Join your yarn by making a standing single crochet around the back post of any fpdc from Round 24 {Photo 1}. Bpsc in the next 9 st’s.
*Bphdc in the next 10 st’s. The last bphdc should fall in the st before the fpdc from Round 24 {Photo 2}. Bpdc in the next 9 st’s. (Make 3 bptr’s in the next st, ch 2 and make 3 bptr’s in the next st.) This will form your corner {Photos 3 and 4}. Bpdc in the next 9 st’s. The last bpdc should fall in the stitch before the fpdc from Round 24 {Photo 5}. Bphdc in the next 10 st’s. Bpsc in the next 20 st’s.* Repeat from * to * 3 more times. Omit the last 10 bpsc’s on the last repeat. Join to the first sc with a sl st.
Stitch Counts:
- Total: 256 st’s and 4 ch-2 corner spaces {80 bpsc’s, 80 bphdc’s, 72 bpdc’s, and 24 bptr’s}
- Per Side: 64 st’s {20 bpsc’s, 20 bphdc’s, 18 bpdc’s, and 6 bptr’s}
Round 27
- If you are going to use the same colour, ch 1 and sc in the same st. Sc in the next 13 st’s.

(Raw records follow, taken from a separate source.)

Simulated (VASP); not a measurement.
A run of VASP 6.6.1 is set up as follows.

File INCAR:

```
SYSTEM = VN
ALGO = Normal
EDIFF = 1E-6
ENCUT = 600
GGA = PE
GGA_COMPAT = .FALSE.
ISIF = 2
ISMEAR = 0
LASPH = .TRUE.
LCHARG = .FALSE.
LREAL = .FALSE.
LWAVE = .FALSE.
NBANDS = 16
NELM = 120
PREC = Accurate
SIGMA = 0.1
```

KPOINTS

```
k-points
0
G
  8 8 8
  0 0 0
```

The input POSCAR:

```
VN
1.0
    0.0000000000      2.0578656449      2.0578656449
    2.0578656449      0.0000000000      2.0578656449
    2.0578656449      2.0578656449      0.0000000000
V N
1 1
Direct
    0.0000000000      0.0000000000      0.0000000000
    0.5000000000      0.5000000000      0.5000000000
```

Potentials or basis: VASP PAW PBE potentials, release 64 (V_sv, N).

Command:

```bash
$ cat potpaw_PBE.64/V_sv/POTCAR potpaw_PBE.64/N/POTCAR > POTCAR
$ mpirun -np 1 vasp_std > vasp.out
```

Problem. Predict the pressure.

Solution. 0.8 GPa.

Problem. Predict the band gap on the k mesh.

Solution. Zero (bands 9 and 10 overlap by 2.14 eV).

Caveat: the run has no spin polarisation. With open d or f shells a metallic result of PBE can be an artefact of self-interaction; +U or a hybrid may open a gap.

- If you are going to use a different colour, start with a standing single crochet in the same st as the sl st join {Photo 1}. Sc in the next 13 st’s.
*Hdc in the next 3 st’s and dc in the next 12 st’s. The last dc should fall in the last bpdc before the 3 bptr’s that form the corner {Photo 2}. Skip the 3 bptr’s. Into the ch-2 corner space: (6 dc, ch 3 and sl st into the third ch from the hook to form a picot, 6 dc). It will be a tight fit getting all 12 dc’s into the corner space. Squish them up good {Photos 3 – 5}. Skip the 3 bptr’s. Dc in the next 12 st’s {indicated with an arrow in Photo 5 and illustrated in Photo 6}, hdc in the next 3 st’s, and sc in the next 28 st’s.* Repeat from * to * 3 more times. Omit the last 14 sc’s on the last repeat. Join to the first sc with a sl st. Fasten off and work away your tails of yarn.
Stitch Count:
- Total: 280 st’s and 4 corner picots {112 sc’s, 24 hdc’s, and 144 dc’s}
- Per Side: 70 st’s {28 sc’s, 6 hdc’s, and 36 dc’s per side}
Round 28
When you make the corners in this round, they will seem too tight for the round. Do not worry about it.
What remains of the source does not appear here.